Oaktree grabs control of Atlantic Coast Life Co. in blockbuster A-Cap deal

Advantage Capital signed an agreement with global investment manager Oaktree Capital Management to provide critical funding support for its financially troubled life insurance subsidiaries.
The firm known as A-Cap announced the deal Friday for Oaktree to acquire a controlling stake in Atlantic Coast Life Insurance Co., while also providing capital to Sentinel Security Life Insurance Co.
Oaktree will fund a “surplus note investment into a newly created captive insurance company,” the new partners explained in a news release.
A-Cap battled state regulators and AM Best in recent years over the financial strength of Atlantic Coast and Sentinel Security. On Jan. 23, AM Best downgraded the financial strength ratings of both insurers. In 2024, A-Cap sued AM Best over a proposed ratings downgrade – a lawsuit later settled.
Kenneth King, chairman and CEO of A-Cap, stressed Oaktree’s “track record of investing alongside insurers, particularly during times of transition.

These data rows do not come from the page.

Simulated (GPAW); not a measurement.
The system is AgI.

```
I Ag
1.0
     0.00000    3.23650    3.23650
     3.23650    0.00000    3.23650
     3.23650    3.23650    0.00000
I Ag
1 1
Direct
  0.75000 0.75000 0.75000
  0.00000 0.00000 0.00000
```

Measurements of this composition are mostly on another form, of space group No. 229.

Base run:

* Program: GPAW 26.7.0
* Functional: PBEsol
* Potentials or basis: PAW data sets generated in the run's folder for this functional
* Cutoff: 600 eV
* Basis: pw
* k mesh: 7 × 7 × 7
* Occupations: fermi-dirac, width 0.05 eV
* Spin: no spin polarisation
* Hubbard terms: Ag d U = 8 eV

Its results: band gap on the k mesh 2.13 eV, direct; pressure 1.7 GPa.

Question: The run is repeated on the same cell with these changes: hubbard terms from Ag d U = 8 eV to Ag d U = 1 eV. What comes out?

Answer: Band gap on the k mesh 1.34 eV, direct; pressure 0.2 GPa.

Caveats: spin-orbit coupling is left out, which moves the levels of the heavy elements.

“Oaktree’s insurance-focused credit expertise and flexible, long-term capital will support disciplined growth of our balance sheet, enhance our asset liability profile, and strengthen our ability to serve our policyholders and distribution partners over the long term,” he added in a news release.
All of the net proceeds from the transactions will be used to “support the growth and long-term objectives of Sentinel and its policyholders,” the release said.
“The company will benefit from our meaningful experience in regulated carve-outs as it works to complete its pre-closing transaction milestones,” said Patrick C. George, senior vice president, global opportunities, at Oaktree. “Following closing, we believe both Atlantic Coast Life and Sentinel will be well positioned to prioritize policyholder protection, financial strength, and sustainable long-term growth.”
Oaktree is a global investment manager specializing in alternative investments, with $223 billion in assets under management as of Dec. 31, 2025. The firm “emphasizes an opportunistic, value-oriented, and risk-controlled approach to investments in credit, equity, and real estate,” the release said.
Financial strength questioned
AM Best said its ratings downgrade is “based on weakness in A-CAP Group’s business profile as manifested in the material decrease in new premium and material increase in surrenders/outflows, as well as reputational damage resulting from publicized regulatory rulings.”
In late 2024 and early 2025, the A-Cap insurers faced severe regulatory actions in Utah and South Carolina due to alleged “hazardous financial conditions” linked to their investment exposure to 777 Partners, a troubled private equity firm.
Regulators argued A-Cap used flawed, internal valuations to overstate the worth of high-risk assets, while independent audits valued those same assets at significantly lower amounts. While the states banned the insurers from writing new business, administrative law judges in both states later stayed or overturned these orders.
A-Cap provided information that “demonstrates surrenders and outflows have decreased,” AM Best noted. The insurers’ primary focus is the fixed index annuity market, a “dynamic and credit sensitive sector with strong long-term prospects,” the ratings agency added.
AM Best downgraded the FSR from B++ (Good) to B (Fair) and the Long-Term Issuer Credit Rating from “bbb” (Good) to “bb+” (Fair) for both A-Cap life insurers.
“The downgrades are also based on a decline in AM Best’s overall assessment of A-CAP Group’s balance sheet strength,” the release added. “AM Best acknowledges A-CAP Group’s pending capital raise, but also recognizes its level of illiquid assets, concentrated reinsurance leverage, which is mitigated through the use of funds held and modified coinsurance agreements, along with a recent decline in its overall capital adequacy ratios that have not fully recovered to historic levels.”